Guadalajara's labor market is so tight that Jabil Circuits of St. Petersburg, Fla., recently decided against expanding there. It will open its next plant in Chihuahua.

Garment manufacturers in Zapotlanejo, a city of 70,000, compete furiously for cutters and sewers for their factories and for sales clerks at the scores of apparel shops that line the city's main streets.

Salvador Placencia, 18, is among the many young people turning their backs on this explosion of employment opportunities.

"There's lots of jobs around now, but they don't pay much," Placencia said as he milked cows near the rural village of La Joya.

Placencia sewed Wal-Mart garments in Zapotlanejo before quitting to help his father operate the family dairy. The youngest of Candelaria Placencia's 11 children, Salvador Placencia now is waiting for two of five brothers working in the United States to come home for a visit and take him back with them.

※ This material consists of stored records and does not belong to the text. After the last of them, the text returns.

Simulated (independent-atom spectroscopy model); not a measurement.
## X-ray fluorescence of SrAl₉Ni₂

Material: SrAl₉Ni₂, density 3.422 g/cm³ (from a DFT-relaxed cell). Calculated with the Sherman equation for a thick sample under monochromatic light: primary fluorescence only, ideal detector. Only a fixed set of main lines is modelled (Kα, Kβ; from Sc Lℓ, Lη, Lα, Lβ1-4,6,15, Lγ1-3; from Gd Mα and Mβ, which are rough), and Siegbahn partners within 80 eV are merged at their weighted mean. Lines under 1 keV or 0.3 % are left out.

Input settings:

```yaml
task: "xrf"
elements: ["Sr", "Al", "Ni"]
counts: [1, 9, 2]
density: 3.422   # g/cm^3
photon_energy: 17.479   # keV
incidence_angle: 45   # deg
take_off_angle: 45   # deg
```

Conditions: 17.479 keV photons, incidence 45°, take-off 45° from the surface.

The pair, employed at a dairy near Santa Barbara, have delayed the trip because they have heard that the United States soon might grant amnesty to undocumented workers and they do not want to miss a chance -- however remote -- to become legal U.S. residents.

Until the brothers visit home, Placencia continues milking 11 cows twice a day.

"I need him here, but I understand it's a better life up there," said his 70-year-old father. "Here, what you earn in one week doesn't even buy a pair of shoes."

With a long tradition of migration to the United States, La Joya is typical of rural villages in western Mexico.

Despite the economic boom in nearby cities, the region remains so poor that when someone this year stole the three televisions that provide long-distance teaching at the secondary school, classes continued meeting without instruction until a private foundation donated replacements.

In June, 12 students graduated from Telesecundaria Benito Juarez Garcia. Without money to go on to preparatoria -- the equivalent of U.S. high school -- they planned to seek full-time work.

Where would the 15- and 16-year-olds look for jobs?

Nearly all the young men and several of the young women said they would go to the United States, rather than work in the factories or the region's many dairy farms.

They had relatives in California, Texas, Florida, Nebraska and the Carolinas, they said, and would join them to toil in fields, factories and meatpacking plants.

"More than half will go," said teaching assistant Moises Jimenez. "If the price of milk drops, they'll all go."

As president, Fox's greatest challenge could be to fulfill his pledge to reduce U.S. migration by raising Mexican salaries.

A free-market enthusiast, Fox is a former manager of Coca-Cola operations in Mexico and Central America, and head of family ranching, leather and shoe-making businesses. As governor of Guanajuato, he led an economic transformation much like Jalisco has experienced since NAFTA.

These experiences make Fox well-aware of NAFTA's half-filled promises. He speaks of taking the pact a step further by turning North America into a full-fledged common market with more opportunities to let Mexicans work legally in the United States.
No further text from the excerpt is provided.